I am tired.
Lately, my weekends have turned into work-ends (Ha. See what I did there. People pay me to write for a living. Not entirely sure why.). In-between classes, my job picking up due to the impending Superbowl, and the few freelance writing jobs I’ve picked up, things have not slowed down. This past week was particularly bad, especially since I’m getting over being sick.
But you didn’t read this to complain and I am not writing this to complain. It’s Monday! What are you reading?
Predictably, I’m still wading through the Delaware River that is Alexander Hamilton by Ron Chernow. As of right now, the book is milling about the subject of George Washington’s “legendary self-control”. After I’m done with Hamilton I might give Ron Chernow’s Titan a try, the Washington counterpart to the Treasury Secretary’s.

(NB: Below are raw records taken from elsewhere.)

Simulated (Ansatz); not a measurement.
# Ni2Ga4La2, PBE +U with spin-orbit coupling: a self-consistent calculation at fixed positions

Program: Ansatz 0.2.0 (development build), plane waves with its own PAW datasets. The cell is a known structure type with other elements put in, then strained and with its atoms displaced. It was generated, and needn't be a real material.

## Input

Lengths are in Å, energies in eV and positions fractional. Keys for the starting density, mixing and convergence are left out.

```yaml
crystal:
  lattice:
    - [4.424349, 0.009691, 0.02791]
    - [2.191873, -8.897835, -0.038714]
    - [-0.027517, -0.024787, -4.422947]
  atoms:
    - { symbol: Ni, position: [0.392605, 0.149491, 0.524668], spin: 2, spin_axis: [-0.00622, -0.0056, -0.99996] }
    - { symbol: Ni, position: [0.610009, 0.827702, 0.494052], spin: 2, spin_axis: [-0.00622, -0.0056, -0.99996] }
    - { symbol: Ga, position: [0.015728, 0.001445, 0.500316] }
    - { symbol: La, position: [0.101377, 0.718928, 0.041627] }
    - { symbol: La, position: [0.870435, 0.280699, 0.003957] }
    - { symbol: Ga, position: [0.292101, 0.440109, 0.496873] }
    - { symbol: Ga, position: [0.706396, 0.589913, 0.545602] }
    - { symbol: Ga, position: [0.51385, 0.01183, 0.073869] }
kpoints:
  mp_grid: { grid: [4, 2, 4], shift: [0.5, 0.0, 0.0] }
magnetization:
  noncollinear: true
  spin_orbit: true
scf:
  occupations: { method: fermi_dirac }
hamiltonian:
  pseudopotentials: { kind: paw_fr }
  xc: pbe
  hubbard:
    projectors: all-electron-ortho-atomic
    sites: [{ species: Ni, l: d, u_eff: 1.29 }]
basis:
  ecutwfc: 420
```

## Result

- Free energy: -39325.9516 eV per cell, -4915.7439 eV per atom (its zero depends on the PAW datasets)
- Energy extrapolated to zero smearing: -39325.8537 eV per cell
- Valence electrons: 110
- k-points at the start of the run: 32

“[about the Articles of Confederation] was a powerful argument for Washington, who had gone to Philadelphia feeling that the war would be incomplete without a new Constitution; now, he knew, the Constitution would be incomplete without an effective new government.”
Washington apparently had this unforeseen rage behind his eyes. Chernow mentions that his calculated, cool demeanor was very clearly cultivated. He was careful to remain aloof and calm, even in the face of those who knew him best (eg., Hamilton, the Marquis de Lafayette, Martha Washington). It’s admirable, especially in the face of this week’s politics.
I’m not particularly political and lately I’ve avoided any kind of talk about politics. In this particular presidency, I think it’s really difficult to have any kind of intelligent, calm discourse. Nevertheless, the state of the White House has been on my mind 25/8.
It’s hard not to read Alexander Hamilton and not think about those kinds of things. You read about what the Founding Fathers wanted for America and wonder what they would’ve said about us now.
“What’s a Twitter?” – George Washington, probably.
“Do you have a whipping boy I could perhaps use?” – John Adams, 1/30/2017.
“Who is Meryl Streep?” – A confused soldier from the Battle of Yorktown, 2017.
I like to think that Hamilton would ask for a pen and paper so he could start writing things down. He devoted himself to writing down what was important and trying to analyze it, and trying to be three steps ahead of everyone so he could perform well.
His drive and his ambition was something to behold. It’s something I try to emulate, but I try to mix it with Eliza Hamilton’s values too. Tranquility. Understanding. Equality.
Pick up a pen, start writing.
Word Count: 435.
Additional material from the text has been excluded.